There is an aquarium at Woods Hole with a collection of many of the kinds of fish that inhabit the waters off Cape Cod. They seem foreign, weird, almost unexampled when you see them in their captured state. I saw a woman standing in front of one of the windows looking at some toadfish, little fat animals with great mouths, squat, with round-edged fleshy fins that gave the appearance of warts and knobs, expertly camouflaged in varied patterns so that they can at once sink in and become a part of the bottom: “Oh!” she cried. “Horrible!”

All the others there become more than the term “fish” when you see them suspended behind glass, floating in their own world of water, strangers in the perfection of their own remoteness. Their dull jaws open and close as they breathe. Their filmy, diaphanous fins wave lightly and loosely. Their flicking eyes pass you by, with a kind of self-enclosed abstractness, a stiffness, as if they had not seen you at all, and no doubt the blurred human form means very little to them. The glass separates the world of water from the world of air. Their bodies curve deliberately and slowly, and then suddenly switch into an unsuspected quickness, while we tourists shove and crowd and gawk from our unbridgeable distance.

At other windows the rays and skates, with fins fused to bodies like wafers, wave through the water. Bottom fish suddenly disappear in puffs of sand. The lean, long sand shark, primitive, tough, swims with infinite smoothness back and forth, an expression of coldness, an incarnate simplicity.

They are all unknown, not of our race, and giving the unknown the old credit of fear, they _are_ horrible, monsters in their realm, with intercommunications, receptions, that we are unable to touch.

An aquarium is a luxury. Most of the fish we see are dead, a boatload of wet, cold, slippery white and gray flounder, cod, or haddock just come into port, or dying, like a striped bass caught by a fisherman casting off the beach--flipping on the sands with all its cool brightness still alive, a slippery, lucent sea green. The color loss is quick as a fish dies, leaving the rippling shades of its great medium behind.

The world of ocean color comes inland in the spring with the alewives that migrate from salt water up inlets, streams, and estuaries on both sides of Cape Cod. They are silver, like the sea they come from, with backs of gray green, and in a shallow stream they seem to reflect the colors of the season, having in fact the ability to change the pigment in their skin so as to blend with their surroundings. They mouth the water and stare forward with their big eyes, running upstream with the unswerving directness of their need to reproduce--which gives us at least one reassuring alliance with them!--and being of a fairly large size compared with most fresh-water fish, they have a look of marine capacities, a fast-schooling fish made for water masses, great sweeping currents, and tides.
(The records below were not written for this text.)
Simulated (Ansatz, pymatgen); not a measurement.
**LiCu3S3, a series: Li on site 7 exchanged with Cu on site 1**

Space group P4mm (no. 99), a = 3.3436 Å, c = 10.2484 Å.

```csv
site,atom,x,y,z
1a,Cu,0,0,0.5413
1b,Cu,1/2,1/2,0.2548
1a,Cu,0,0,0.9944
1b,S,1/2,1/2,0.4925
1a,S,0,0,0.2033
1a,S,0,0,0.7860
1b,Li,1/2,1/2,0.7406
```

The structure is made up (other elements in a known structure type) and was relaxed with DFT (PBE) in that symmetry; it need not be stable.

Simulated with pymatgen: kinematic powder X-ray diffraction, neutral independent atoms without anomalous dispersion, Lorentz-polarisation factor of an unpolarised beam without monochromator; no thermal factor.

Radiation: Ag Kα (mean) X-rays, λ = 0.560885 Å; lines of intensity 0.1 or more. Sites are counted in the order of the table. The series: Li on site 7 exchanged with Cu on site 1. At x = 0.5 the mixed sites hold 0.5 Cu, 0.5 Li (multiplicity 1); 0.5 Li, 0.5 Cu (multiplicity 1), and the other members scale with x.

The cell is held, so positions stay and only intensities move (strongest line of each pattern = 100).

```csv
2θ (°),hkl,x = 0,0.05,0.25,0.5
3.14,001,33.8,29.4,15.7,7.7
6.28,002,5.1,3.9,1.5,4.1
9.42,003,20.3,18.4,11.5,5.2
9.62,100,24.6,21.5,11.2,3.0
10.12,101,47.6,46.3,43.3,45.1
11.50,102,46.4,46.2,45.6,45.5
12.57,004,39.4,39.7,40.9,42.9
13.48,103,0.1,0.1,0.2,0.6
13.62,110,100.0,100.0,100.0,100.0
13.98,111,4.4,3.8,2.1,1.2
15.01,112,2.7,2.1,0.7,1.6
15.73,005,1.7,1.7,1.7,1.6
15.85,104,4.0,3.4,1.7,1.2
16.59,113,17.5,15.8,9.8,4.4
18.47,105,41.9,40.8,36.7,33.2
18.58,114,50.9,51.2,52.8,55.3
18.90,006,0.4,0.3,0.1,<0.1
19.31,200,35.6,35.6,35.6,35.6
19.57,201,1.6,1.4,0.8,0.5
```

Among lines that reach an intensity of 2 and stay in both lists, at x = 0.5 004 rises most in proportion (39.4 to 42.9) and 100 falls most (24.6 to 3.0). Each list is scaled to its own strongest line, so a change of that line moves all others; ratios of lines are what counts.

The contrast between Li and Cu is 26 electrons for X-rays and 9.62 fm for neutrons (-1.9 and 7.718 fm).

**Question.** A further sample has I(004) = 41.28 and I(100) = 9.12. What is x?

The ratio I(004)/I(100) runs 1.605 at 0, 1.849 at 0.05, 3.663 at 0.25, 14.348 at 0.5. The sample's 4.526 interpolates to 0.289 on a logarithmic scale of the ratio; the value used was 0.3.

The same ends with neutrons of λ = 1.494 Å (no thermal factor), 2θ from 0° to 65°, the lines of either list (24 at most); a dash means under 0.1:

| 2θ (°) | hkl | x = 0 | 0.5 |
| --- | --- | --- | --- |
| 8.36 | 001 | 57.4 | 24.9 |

Even the alewives, which migrate by the hundred thousands, are only suggestive of the far running but hidden nature of the oceanic depths. Most of us, failing a glass-bottom boat or a glass-sided submarine, have to stand on the beach and take in the vast motions of the sea surface with only the vaguest idea of what is happening below. Sometimes it looks like a bowl of dazzling, dashing light, and at others a gray, monotonous range under a raw wind with white-groined waves constantly moving across its distances. The sea takes all the light and air, the storms, clouds, moon, and stars, in endless, various reflections over its watery reaches, with a monumental acceptance.

Are there not a thousand ways to describe the sea which in their sum amount to inscrutability? How can you translate its abundance even by counting so many thousands of protozoa in a drop of water? Who can fathom the range of appetite it contains, the ferocity of the life its amplitude allows?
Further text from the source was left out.